SpaceX once again made history on Friday (15 December) by successfully launching a used rocket and spacecraft in a historic resupply mission to the International Space Station. The Elon Musk-owned company launched the pre-flown Falcon 9 rocket from Cape Canaveral Air Force station in Florida lifting its robotic Dragon capsule on its latest resupply run to the orbiting space station.

In its now signature move, SpaceX also nailed the landing of its rocket booster yet again at Landing Zone 1 at Cape Canaveral less than 10 minutes after liftoff. The Falcon 9 rocket booster was previously flown in the CRS-11 mission in June earlier this year.

Marking SpaceX's 50th Falcon 9 rocket launch and its 13th commercial cargo flight for Nasa, the CRS-13 mission lifted about 4,800 pounds (2177kg) worth of crew supplies, experiments and research to the space station.

The launch was initially scheduled for liftoff on Tuesday (12 December) but was later delayed by SpaceX for further ground-systems checks, inspection and cleaning of the rocket's second-stage fuel system.

Prior to launch, the 45th Space Wing of the US Air Force tweeted that the mission also marked the 19th launch from Cape Canaveral's Eastern Range in 2017.

"This was a fantastic way to end the year for SpaceX east coast launches," Jessica Jensen, director of SpaceX's Dragon Mission Management, said. "It was a great launch."

The refurbished Dragon spacecraft was previously launched in SpaceX's sixth cargo resupply mission to the ISS in April 2015. Some of the science experiments to be delivered include a sensor to measure the Sun's energy output to Earth, a space-junk tracker and barley seeds for Budweiser to determine the possibility of brewing the first beer on Mars.

It is also reportedly carrying a couple of Christmas presents for crewmembers onboard.

"I cannot confirm nor deny the presence of Christmas presents," Kirk Shireman, NASA's ISS program manager, said. "There are crew care packages, and as program manager I don't have to go inspect all those. So it wouldn't surprise me, but I can't say for certain."

Friday's launch was also the first lift off of Launch Pad 40 since the spectacular and expensive Falcon 9 explosion on 1 September 2016 during a fueling procedure that destroyed the Falcon 9 rocket, its $200m (£150.1m) satellite payload and grounded SpaceX for months.

On Sunday, NASA astronauts Mark Vande Hei and Joe Acaba will capture the Dragon spacecraft using the ISS' robotic arm and install it on the station's Harmony module. The capsule will remain docked at the station for about a month before returning to Earth in January with the results of previous experiments.

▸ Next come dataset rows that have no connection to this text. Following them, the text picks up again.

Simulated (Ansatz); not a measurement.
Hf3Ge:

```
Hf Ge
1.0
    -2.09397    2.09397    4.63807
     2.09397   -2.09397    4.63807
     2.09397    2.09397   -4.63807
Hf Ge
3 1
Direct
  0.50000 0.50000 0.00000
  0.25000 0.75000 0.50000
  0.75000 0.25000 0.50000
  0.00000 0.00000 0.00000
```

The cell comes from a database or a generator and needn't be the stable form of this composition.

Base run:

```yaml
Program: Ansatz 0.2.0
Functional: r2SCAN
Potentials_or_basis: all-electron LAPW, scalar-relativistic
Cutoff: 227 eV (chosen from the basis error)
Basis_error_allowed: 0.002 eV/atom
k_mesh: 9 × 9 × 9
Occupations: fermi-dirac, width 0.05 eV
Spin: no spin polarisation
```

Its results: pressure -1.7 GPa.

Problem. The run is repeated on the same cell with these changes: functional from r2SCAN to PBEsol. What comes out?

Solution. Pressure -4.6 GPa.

SpaceX CEO Elon Musk has long touted full and rapid reusability in an effort to cut launch and space hardware prices and make access to space cheaper and more accessible.

"In the long run, reusability is going to significantly reduce the cost of access to space, and that's what's going to be required to send future generations to explore the universe,"Jensen said during Monday's briefing, Space.com reports.

So far, SpaceX has pulled off 17 successful launches this year with one more slated for 22 December when it launches.

Live coverage of the rendezvous and capture of the Dragon spacecraft will begin at 4:30AM EST on Sunday (17 December) on Nasa's website. Coverage of the installation will begin at 7:30AM.